# Topic A1/A2 — Introducing Statistics + Tables & Graphs

## Topic A1 — Introducing Statistics

### Difference between descriptive and inferential statistics

Descriptive, well… describe a population or a sample. Tells about the features of the data. Examples of desciptive statistics?

• Climate change
• [Econ example] Tax data

Inferential stats start from a sample and try to generalize to the population. It also tries to draw relationships between variable, testing hypotheses and even draw predictions.

Bottom line: we need representativeness in our samples

### Data types

A good way to think about data types is to think in terms of two dimensions: time and individuals/subjects.

It’s a very simple model: time and subject can take either value ‘1’ or ‘many’. So a the start, you have 1 time point and 1 individual. But you can’t say much with that can you? That’s just anecdotal evidence. So let’s see what we get when we expand these dimensions.

### Cross-sectional data

A bunch of individuals, at one period in time

• [Class ex] Mortality rate
• Guiness consumption in this class in September

Like a snapshot: you observe 100ppl at time T

The key is that it only looks at one specific time point or (or period, summarized as a point).

### Time series data

One individual over time. It’s like a tracker measuring a specific variable over time. Like your step counter on your phone or smartwatch, or you personal daily consumption of Guiness over the month.

### Panel data

It’s a tracker on a bunch of people. So it would be getting all of you guys’ step counter and appending them together to form one dataset: a panel data set. In terms of Guiness consumption, it’s your and your classmates daily consumption over the month, for example.

[Show examples of how it appears in a table, stat software]

### Quantitative vs qualitative variables

Quantitative is basically stuff you can measure with numbers. Any examples?

• CO2 concentration in the atmosphere (continuous)
• Liters of Guiness (continuous)
• Pints of Guiness (0 to 2; more than 2 to 4; etc)
• Numbers of brothers and sisters (discrete, can’t slice it in smaller pieces)
• Elevators in a building (discrete)

Qualitative is describing a certain state or feature. Any examples?

• Computer is working / not working (state, nominal)
• Member of political party (nominal)
• Able to speak Irish (nominal)
• “Agree with this statement… (1) mostly not (2) not really (3) indifferent (4) a bit (5) mostly yes” (ordinal)

Coded in what is called a dummy variable.

[Done above]

[Done above]

### Interval vs Ratio

Interval when the interval between two values is meaningful.

Ratio has a clear definition of 0.0 of “it”: there is none (no quantity) when variable equals 0.

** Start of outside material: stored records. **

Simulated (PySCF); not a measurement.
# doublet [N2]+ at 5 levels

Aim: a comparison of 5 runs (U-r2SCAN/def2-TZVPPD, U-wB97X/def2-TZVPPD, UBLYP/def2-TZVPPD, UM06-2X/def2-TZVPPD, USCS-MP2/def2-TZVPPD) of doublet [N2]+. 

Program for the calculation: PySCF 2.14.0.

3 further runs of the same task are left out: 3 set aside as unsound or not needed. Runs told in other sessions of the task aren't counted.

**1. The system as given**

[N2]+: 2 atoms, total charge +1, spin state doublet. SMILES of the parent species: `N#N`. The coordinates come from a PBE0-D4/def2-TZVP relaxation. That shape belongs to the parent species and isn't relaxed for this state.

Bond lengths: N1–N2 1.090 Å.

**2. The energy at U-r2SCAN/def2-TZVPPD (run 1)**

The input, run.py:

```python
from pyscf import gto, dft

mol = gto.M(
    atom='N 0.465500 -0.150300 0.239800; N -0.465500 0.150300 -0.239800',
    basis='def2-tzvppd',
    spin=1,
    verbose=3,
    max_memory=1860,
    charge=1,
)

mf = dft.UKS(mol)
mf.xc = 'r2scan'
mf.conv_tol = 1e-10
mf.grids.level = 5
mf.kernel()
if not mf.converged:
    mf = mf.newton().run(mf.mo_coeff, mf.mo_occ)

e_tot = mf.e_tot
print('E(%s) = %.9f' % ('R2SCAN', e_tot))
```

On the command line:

Temperature: C° or F° ar interval, Kelvins are ratio.

## Topic A2 — Tables & Graphs

In this topic we divide quantitative data in classes. It can be arbitrary, or based on some classification.

### Absolute frequency

It’s the absolute number of times this category appears in your data.

### Relative frequency

It’s the absolute times it appears divided by the total number of observations

### Cumulative frequency

When categories are ordered, you can “stack” the absolute frequencies (total goes to the total number of observations).

### Cumulative relative frequency

Same as above but with relative frequencies (total 100%).

### Histogram

Visual representation of frequency distribution. Two main characteristics:

• Heights: frenquency
• Width: class width

### Polygon

Same, but linking the top of the bars together

### Ogive

Plots the cumulative relative frequency. The x-axis represents the upper limits of each classes.

### Scatter plots

It’s a spatial representation of two variables and shows their relationship together.

When hours of the day vary, does Guiness consumption vary? If you plot time as the x-axis and pints on the y-axis, can we draw the scatter plot?